There are so many possibilities here. Take a look into your past and see if there are any patterns.

Hope this helps, good luck!

2007-11-05 00:31:45 · answer #3 · answered by ashnperry 3 · 4 0

Sex in a relationship is very important especially to the guy. If you no longer desire him the way you did before, then you are either A) bored with it, and need to spice things up a bit, or B) you dont love him like you think you do. It seems that you need to step back and ask yourself if you really love him, or if he's just a secure feeling for you. It is too easy to mix the two up. If you stay in this realtionship for security, then you are being selfish. If he needs the sex, no matter how much he loves you, he will find it elsewhere. If you do love him, try new things with him, something to bring back the spark. If you don't love him then let him go. A relationship is about all combined not just a little of each.

2007-11-05 00:50:08 · answer #4 · answered by dannah1129 2 · 0 0

Nothing wrong with it. You have different drives and that is the same with most couples. He's not pressuring you so that's good, you shouldn't feel you have to turn it on when you aren't in the mood. If anything he you did roll over to please him whenever he wanted, the whole experience becomes a chore and you'll stop enjoying it.

Ignore everyone on here that says you don't love him, or have got a problem. It's rubbish.

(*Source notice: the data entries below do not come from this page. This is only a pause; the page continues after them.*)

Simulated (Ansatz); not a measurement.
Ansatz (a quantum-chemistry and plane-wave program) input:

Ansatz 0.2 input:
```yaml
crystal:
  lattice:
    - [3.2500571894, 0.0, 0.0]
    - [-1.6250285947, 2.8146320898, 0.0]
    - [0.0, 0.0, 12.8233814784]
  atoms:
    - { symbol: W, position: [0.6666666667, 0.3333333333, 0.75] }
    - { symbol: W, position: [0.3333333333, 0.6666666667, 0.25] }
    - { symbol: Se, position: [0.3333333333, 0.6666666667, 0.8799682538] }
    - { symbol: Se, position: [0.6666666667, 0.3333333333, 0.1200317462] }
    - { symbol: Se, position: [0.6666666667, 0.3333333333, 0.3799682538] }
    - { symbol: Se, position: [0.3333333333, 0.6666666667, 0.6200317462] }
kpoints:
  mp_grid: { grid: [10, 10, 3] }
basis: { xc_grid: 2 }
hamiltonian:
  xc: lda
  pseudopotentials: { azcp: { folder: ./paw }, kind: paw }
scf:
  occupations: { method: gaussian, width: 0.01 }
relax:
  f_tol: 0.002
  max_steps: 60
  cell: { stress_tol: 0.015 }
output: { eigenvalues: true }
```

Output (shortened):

2007-11-05 00:35:31 · answer #5 · answered by Blondie Bear 3 · 0 0

I think this is normal - I have definitely felt this way. I love feeling safe and loved, but it's not always exciting. I was incredibly hot for my boyfriend when we first started dating so I know it's not him or the sex. Another problem is the worrying - now sex has become this big issue associated with guilt, doubts about my relationship and concerns about things like being frigid. It's hard, but try not to worry about it. Try to pick times when you're feeling good (like after exercise) and initiate sex. It's okay if there's a little bit of duty but if you initiate it you'll probably feel sexier instead of guilty for resisting his advances.

2007-11-07 01:57:58 · answer #6 · answered by Anonymous · 0 0

Listen hon, if you don't like sex you're doing it wrong!

Find the reason you don't like it, there must be some sort of issue. Do you not orgasm, or not get the pleasure you need? If you don't you CAN fix it, clear communication is the key.

Sure, sex is not everything, but physical intimacy is VERY important for a healthy relationship.

If my partner didn't want to have sex with me, I would be extremely mad. I would take it to mean that they don't love me or find me desirable (or rather that they are retarded, since I know I', desirable), either way, it wouldn't last.

You don't have to always want sex, but not wanting it at all is a sign of some issue that needs to be overcome. Sex should be a thing to look FORWARD to! It should be WONDERFUL and a thing that brings you both closer together.

There is no reason your boyfriend can't make you feel as safe and as loved as he already does WHILE he is having sex with you.

Please, do try to enjoy yourself more and find out how you can make it better, no one deserves to miss out on awesome pleasurable sex, it shouldn't be a chore for you.

I hope you work it out soon. <3

2007-11-05 00:32:38 · answer #7 · answered by myleslr 5 · 1 2

That's something I just don't understand...why is it that everyone assumes that love means that you must have sex with someone every time they ask for it? Yes, if you love someone you will probably have sex...but there should be more to a relationship then just sex! What's wrong with laying in each others' arms, or watching a movie together, or even going out and playing basketball or something! A relationship shouldn't revolve around sex...it should revolve around loving each other in all aspects. Given...sex is good...don't get me wrong there...but if you/he is in the relationship just for that...then there is something wrong.

I'm not sure if that answers your question or not...or maybe I'm just rambling.

2007-11-05 00:31:42 · answer #8 · answered by Anonymous · 3 1

Just don't do anything and the problem will eventually go away. Of course so will your boyfriend but you couldn't be too concerned about that or else you'd be having sex with him.

2007-11-05 00:54:18 · answer #9 · answered by Anonymous · 0 0

It sounds like you are not ready to have sex. Stop guilting yourself into doing something you are not comfortable with. You should have sex with someone when you are totally comfortable with the idea. Whether tit is when you are in love or on your wedding night is up to you. There is nothing wrong with your relationship if you decide you are not ready. America makes us think that having sex young is normal and if you don't you are a freak. Don't listen to what anyone else tells you (even him). Do it when you are totally ready. Not before.

2007-11-05 00:32:02 · answer #10 · answered by Kima 2 · 1 0

Your only 24 and your feeling like this? It's not you it's your boyfriend, you are just not attracted to him in a sexual way,he's more like your best pal which is fine if you've been married for 15 years and you've had kids!

Please don't waste your 20's in a relationship that's run it's course

I was doing exactly the same with my husband "doing it" because I had to , made me feel sick in the end and by meeting someone else who just by talking to me gave me goose pimples I knew what was wrong, I thought it was me and my drive had gone well it wasn't!